Stock Data & AR Models

Stock Data & AR Models
One-year autoregressive stock price projection of GameStop, starting from 1/1/2025

The first step in this tutorial is to get access to wrds (Wharton Research Data Services) which can be done here if you are a Kelley Student. You can also use Polygon or other stock data APIs.
Assuming you are using wrds, you'll need to get data this way:

import wrds
db = wrds.Connection()
💡
Do not forget to pip install wrds

Now, let's get data for a specific stock. WRDS allows you to pass in SQL to their API endpoints, so we'll do that. In this case, we'll be looking at GameStop stock (ticker: GME hence the WHERE ticker = 'GME' condition).
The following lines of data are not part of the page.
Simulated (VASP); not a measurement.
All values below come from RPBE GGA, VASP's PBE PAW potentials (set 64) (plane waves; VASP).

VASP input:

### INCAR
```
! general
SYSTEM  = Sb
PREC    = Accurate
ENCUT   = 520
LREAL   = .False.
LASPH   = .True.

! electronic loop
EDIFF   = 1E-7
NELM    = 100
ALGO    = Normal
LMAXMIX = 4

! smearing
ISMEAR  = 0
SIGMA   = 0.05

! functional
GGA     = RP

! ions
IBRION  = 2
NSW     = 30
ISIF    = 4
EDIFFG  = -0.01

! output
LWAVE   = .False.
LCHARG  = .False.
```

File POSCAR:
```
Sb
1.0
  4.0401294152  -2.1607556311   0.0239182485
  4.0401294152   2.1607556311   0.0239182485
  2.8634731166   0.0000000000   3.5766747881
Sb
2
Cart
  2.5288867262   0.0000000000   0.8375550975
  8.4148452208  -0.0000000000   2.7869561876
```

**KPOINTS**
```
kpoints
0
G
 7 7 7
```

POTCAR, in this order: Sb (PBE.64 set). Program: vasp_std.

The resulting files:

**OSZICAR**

gamestop_data = db.raw_sql("""
    SELECT
        dlycaldt,
        dlyret as daily_return,
        dlyprc as price,
        dlyvol as volume
    FROM crsp.dsf_v2
    WHERE ticker = 'GME'
    AND dlyret IS NOT NULL
    AND dlycaldt > '2000-01-01'
    ORDER BY dlycaldt
""")

import pandas as pd
df = pd.DataFrame(gamestop_data)

df['date'] = pd.to_datetime(df['dlycaldt'])
df.set_index('date', inplace=True)

Now, to make sure that there are no issues with our data by viewing the df:

df

Now, let's graph the distribution of daily returns for the security:

import matplotlib.pyplot as plt
import seaborn as sns
import numpy as np

# extracting the returns
returns = df['daily_return'].dropna()

plt.figure(figsize=(10, 6))
sns.histplot(data=returns, bins=50, kde=True, stat='density')
plt.title('Distribution of GameStop Daily Returns')
plt.xlabel('Daily Return')
plt.ylabel('Density')
plt.grid(True, alpha=0.3)

mean_return = returns.mean()
median_return = returns.median()
plt.axvline(mean_return, color='red', linestyle='--', label=f'Mean: {mean_return:.2%}')
plt.axvline(median_return, color='green', linestyle='--', label=f'Median: {median_return:.2%}')
plt.legend()

plt.gca().xaxis.set_major_formatter(plt.FuncFormatter(lambda x, _: f'{x:.0%}'))
plt.tight_layout()
plt.show()

print("Summary Statistics of Daily Returns:")
print(f"Mean: {returns.mean():.4%}")
print(f"Median: {returns.median():.4%}")
print(f"Standard Deviation: {returns.std():.4%}")
print(f"Min: {returns.min():.4%}")
print(f"Max: {returns.max():.4%}")
print(f"Skewness: {returns.skew():.4f}")
print(f"Kurtosis: {returns.kurtosis():.4f}")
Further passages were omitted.